Skip to content

A set of basic Python scripts to "summarize" tweet information and to download tweet media from your Twitter Archive!

Notifications You must be signed in to change notification settings

ComplexRalex/extract-archive-tweet-media

Folders and files

NameName
Last commit message
Last commit date

Latest commit

 

History

3 Commits
 
 
 
 
 
 
 
 
 
 
 
 

Repository files navigation

EATM

Acronym for eat meat Extract Archive Tweet Media. It's a set of Python scripts to extract basic information about your tweets from your archive.

Features

  • Summarize your tweet database into a CSV file
  • Download all the tweet media you have tweeted/retweeted/replied

Requirements

  • Python 3.10
  • Modules in requirements.txt (version may vary though)
  • Experience using terminal/console

First steps

Twitter Archive

First of, you must request your Twitter Archive, which will be sent to you once it's finished (time varies depending on the amount of data you have).

Extracting tweets

You will soon notice there are three elements inside this archive file.

    Your Twitter Archive
(1) │   Your archive.html
(2) ├───assets
(3) └───data
        │   account-creation-ip.js
        │   ...
(>)     │   tweets.js
        │   ...
        │   verified.js
        │   
        ├───community_tweet_media
        ├─── - - -
        └───tweets_media

Go inside the data folder, and copy the tweets.js file, since is the only one you'll need to use this script.

Format file

Despite the extension, this file could be easily "converted" to a JSON file. Consider the file to have a similar structure as the following.

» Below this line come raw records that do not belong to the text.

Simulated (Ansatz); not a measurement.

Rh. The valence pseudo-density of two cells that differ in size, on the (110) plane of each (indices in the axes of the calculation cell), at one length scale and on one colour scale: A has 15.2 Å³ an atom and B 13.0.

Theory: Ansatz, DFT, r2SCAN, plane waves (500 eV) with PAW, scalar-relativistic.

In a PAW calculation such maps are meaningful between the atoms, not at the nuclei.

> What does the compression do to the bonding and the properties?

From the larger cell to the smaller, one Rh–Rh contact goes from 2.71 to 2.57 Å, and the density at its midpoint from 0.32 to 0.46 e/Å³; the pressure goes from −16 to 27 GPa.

window.YTD.tweets.part0 = [
  {
    "tweet" : {
        ...
    }
  },
]

You only have to delete the first part of the line (the one with window.YTD). After doing so, the result should be like the one below.

[
  {
    "tweet" : {
        ...
    }
  },
]

Finally, change the extension from .js to .json, and then it's ready to go!

Commands

Assuming you've already installed Python, configured a venv, and installed the requirements.txt modules, you can run any of the following three scripts.

Tip. Whenever you are unsure how to run the commands, -h option will be your friend!

get_tweet_csv.py

This script will collect very basic stuff, like tweet_id, tweet_date, tweet_text and tweet_url (among others).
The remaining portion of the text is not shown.